Zero-Downtime Kubernetes Deployments

There has been a lot of work going on in Core Customer over the last few months to migrate our OIDC/OAuth2 identity service from our tactical container platform to on-premises Kubernetes clusters. I’ve spoken about our homebrew container platform (Corbenetes) before, but here’s the essentials.

We built a container platform using Chef and Docker as a stepping stone to Kubernetes. It utilised our existing apps-on-virtual-machines deployment and operational patterns, and so this allowed Software Engineers to develop their applications in a cloud-native manner in a familiar way, and without needing to use the (at the time) brand new Kubernetes platform.

Now we have a very high level of confidence in said new Kubernetes platform, we are migrating projects over and decommissioning our middle-ground solution.

The migration actually went a lot smoother than we anticipated, especially seeing as this is the first large-scale service we have built on Kubernetes. One thing we hadn’t initially accounted for was the different ways in which health checks would be used by the underlying platform to detect whether or not traffic should be sent to a specific container. For some context, our current Corbenetes architecture looks similar to the below with one traefik container and two app containers per host (alongside a number of supporting containers for logging and metrics that aren’t shown here).

Traefik acts as a proxy, handling both TLS-termination and sending requests to the two backends that are available on the host. The upstream load balancer examines the health endpoints of the applications (via traefik) as well as traefik’s own /ping endpoint. When we do a restart of the application as part of a release, we stop traefik, which allows existing connections to the application to clear down, and takes it out of service in the load balancer so no further requests are sent to this host. Once the applications have finished dealing with their requests, they too are closed down. Because of this, the shutdown of the application itself doesn’t need to be the cleanest, as by the time it receives the shutdown signal there are no requests being served by it.

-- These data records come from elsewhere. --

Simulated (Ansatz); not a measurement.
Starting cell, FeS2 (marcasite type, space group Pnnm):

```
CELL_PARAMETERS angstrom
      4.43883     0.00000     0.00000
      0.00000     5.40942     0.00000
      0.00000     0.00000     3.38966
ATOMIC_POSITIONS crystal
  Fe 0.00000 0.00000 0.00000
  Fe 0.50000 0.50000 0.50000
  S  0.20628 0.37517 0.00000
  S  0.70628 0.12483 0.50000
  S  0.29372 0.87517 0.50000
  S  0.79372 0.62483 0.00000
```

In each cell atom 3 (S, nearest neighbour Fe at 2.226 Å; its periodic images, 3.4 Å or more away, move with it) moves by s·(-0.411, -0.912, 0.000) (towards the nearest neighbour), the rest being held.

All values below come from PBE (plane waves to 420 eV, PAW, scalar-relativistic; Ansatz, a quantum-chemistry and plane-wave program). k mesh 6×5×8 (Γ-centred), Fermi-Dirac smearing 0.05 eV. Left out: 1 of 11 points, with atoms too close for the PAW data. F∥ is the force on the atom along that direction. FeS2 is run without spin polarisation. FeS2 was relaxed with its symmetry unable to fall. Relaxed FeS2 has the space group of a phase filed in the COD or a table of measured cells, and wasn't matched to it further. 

The following image shows our current architecture now we’re on Kuberbetes, again very high level. We have traefik and app Pods, each exposed with a Service (essentially a cluster of Pods and a policy allowing access to them). The traefik Service is exposed outside the cluster to allow incoming connections from the load balancer, and we make use of the Ingress resource to direct traffic destined for specific URLs to the app backend Service.

How Kubernetes handles health checks

Our health checks are defined as part of our Deployment manifest, for both traefik and the application. Initially we used the same health check endpoints as we had been using previously. Our manifest looked a little like this.

traefik

livenessProbe:
  failureThreshold: 2
  httpGet:
    path: /ping
    port: 80
    scheme: HTTP
  initialDelaySeconds: 10
  periodSeconds: 5
readinessProbe:
  failureThreshold: 2
  httpGet:
    path: /ping
    port: 80
    scheme: HTTP
  periodSeconds: 5

application

livenessProbe:
  failureThreshold: 2
  httpGet:
    path: /ping
    port: 8081
    scheme: HTTP
  initialDelaySeconds: 10
  periodSeconds: 5
readinessProbe:
  failureThreshold: 2
  httpGet:
    path: /ping
    port: 8081
    scheme: HTTP
  periodSeconds: 5

This seemed to work out alright. Our Pods were up and running when we expected them to be, and when we force stopped the application, the health check went bad and the Pod was deleted. It was at this point we started doing extensive performance testing of the application on this new platform. We noticed an issue with cold starts. It appeared that the first time a non-health check request was made to each application Pod, the response time was around six seconds. The was obviously a suboptimal situation, and another reason why we do lots of performance testing using production-like load profiles.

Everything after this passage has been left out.